Most here are going to tell you to not buy anything less than an 8 inch jointer.  There's absolutely nothing wrong with an 8" jointer as long as it's within your budget.  Considering the difference in pricing between a 6" and and 8" jointer, I personally think it's a waste of money for 2 additional inches.

I've had a 6" jointer in my shop for many years and really wouldn't want to live without it.  For most of what I build, it more than enough.  If/when I need something wider, which is a rare occasion, I have a drum sander, planer, and hand planes that get the job done.  Yes, sometimes I have to throw together a quickie sled to use the planer or drum sander but, that's an easy trade off for me considering the price tag on an 8" jointer.  Also, if I'm over 6 inches, chances are that I'm also over 8 inches so would need to find the same solutions anyway.  So, unless you're going to go really big, why wast the money?

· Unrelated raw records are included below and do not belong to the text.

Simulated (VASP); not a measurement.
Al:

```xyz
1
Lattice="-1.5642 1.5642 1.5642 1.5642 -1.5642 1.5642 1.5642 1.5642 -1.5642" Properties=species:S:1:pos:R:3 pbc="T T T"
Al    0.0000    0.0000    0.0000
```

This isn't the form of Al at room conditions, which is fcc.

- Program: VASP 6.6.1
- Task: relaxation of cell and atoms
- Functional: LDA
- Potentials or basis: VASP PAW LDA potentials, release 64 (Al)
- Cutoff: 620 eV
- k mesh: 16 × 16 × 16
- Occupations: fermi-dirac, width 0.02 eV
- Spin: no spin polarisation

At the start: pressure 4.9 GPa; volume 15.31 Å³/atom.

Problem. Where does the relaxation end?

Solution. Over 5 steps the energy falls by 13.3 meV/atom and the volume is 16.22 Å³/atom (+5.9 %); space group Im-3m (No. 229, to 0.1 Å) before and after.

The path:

The next big question comes down to cutter heads.  Do you get a helical head or straight knives?  Really, this depends on what you're working with.  If you're working with a lot of figured woods, then the helical head is the way to go.  If you're just looking to make lumber flat and reduce thickness then, the helical head is another waste of money.  For the record, I have straight knives on my jointer.

So, in the end, it really depends on what you're building.  All of us here can toss our opinions at you and most will have logical reasons behind their opinions - see my rambling above - but, really, only you can answer that question.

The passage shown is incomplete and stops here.